If you are a business owner, board director, or CEO, one question should be front and center in your business strategy discussions. That is, “What is my company’s plan to get to Net Zero?”. Your ability to access capital, respond to supply chain requirements, mitigate risk, and act in response to changing stakeholder demands may depend on it.
Net Zero, or Carbon Neutrality, refers to the balance between the amount of greenhouse gas (GHG) your company produces versus the amount your company removes from the atmosphere. Net Zero is achieved when the amount you add is no more than the amount taken away. Net Zero has become a mandate for many countries and businesses, and a key driver of their sustainability strategy.
The principles of sustainability are organized around three pillars:
- Environmental – Your company’s impact on energy consumption, water and effluents, biodiversity, greenhouse gases (GHG) emissions, and waste.
- Social – Your company’s focus on employment regulations, health and safety, training and education, and your contribution to the communities and stakeholders you serve.
- Governance – Your company’s policies, management systems, decision support, internal controls, risk management, compliance with laws and regulations.
Sustainability and ESG is about meeting the needs of the present without compromising the ability of future generations to meet their needs, and in so doing, enhancing your company’s ability to create long-term value. Corporate leaders are being continually challenged on the question of how the businesses they serve contribute to or mitigate the myriad of ESG issues that face us today, with GHG emissions at the top of the list.
Companies are using their influence to drive change in sustainable business practices such as energy procurement and consumption, and they are holding suppliers responsible for environmental performance, workplace safety, and basic human rights. By proactively acknowledging these impacts on our world, we are recognizing that ESG directly affects business profitability and the long-term viability of your company.
From hi-tech companies like Apple and Microsoft, to diversified energy companies like Shell and British Petroleum, corporations around the globe are making public declarations and setting timetables to get to their company to Net Zero. According to the United Nations, “more than 130 countries have now set or are considering a target of reducing emissions to Net Zero by mid-century (2050). While Net Zero is a critical longer-term goal, steep emissions cuts – especially by the largest greenhouse-gas emitters – are imperative in the next 5 to 10 years to keep global warming to no more than 1.5 °C and safeguard a livable climate.”
There is a growing societal expectation of corporate leaders to take a stand or engage in outright activism regarding important environmental and social topics. Company leaders are facing pressure from political activists, social media, customers, employees, and their communities to choose a side and make investment decisions based on the issues held dear by these stakeholders.
In many instances, leaders are being compelled to provide public statements that clearly articulate their policies on subjects such as immigration, diversity, community investment, and their plans to fight climate change. Many countries have already or will be instituting mandated ESG reporting requirements that include GHG emissions. In the US, ESG reporting is still voluntary and considered a form of self-regulation. We believe this self-regulation will give way to mandated compliance and disclosure requirements during the Biden administration.

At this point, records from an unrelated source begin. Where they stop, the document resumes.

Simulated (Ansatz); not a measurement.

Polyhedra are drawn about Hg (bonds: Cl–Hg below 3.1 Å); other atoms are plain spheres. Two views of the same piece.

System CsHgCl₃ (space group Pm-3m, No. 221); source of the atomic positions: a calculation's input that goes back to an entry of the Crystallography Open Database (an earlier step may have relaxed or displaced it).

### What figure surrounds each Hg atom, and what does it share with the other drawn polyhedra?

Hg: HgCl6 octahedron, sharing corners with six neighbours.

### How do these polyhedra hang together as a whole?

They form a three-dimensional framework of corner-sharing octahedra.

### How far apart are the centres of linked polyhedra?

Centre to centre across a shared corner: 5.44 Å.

Choosing to ignore the importance of Sustainability and ESG is to ignore the inherent recognition of its impact on our environment, your bottom line, and your relationships with your customers. For the consumer, a company’s approach to ESG often influences their buying decisions more than price, it also impacts how a consumer feels about your brand and their likelihood to do business with you.
We believe sustainability is more than just “going green”, it is a deliberate and measurable way of conducting business. If you are not preparing yourself for the eventual changes that will be demanded to get to a Net Zero way of life, you risk the very existence of your business. If you have not begun this process, there is no time to waste. Developing a sustainability and ESG strategy will help create the culture you desire and infuse a sense of shared purpose at every level of your organization.
As the countdown to Net Zero begins, your strategy and implementation plan to get your company to Net Zero will be a key factor in your future success. Climate change and its disastrous effects on our planet will impact everyone. Companies achieving Net Zero emissions is at the heart of this fight.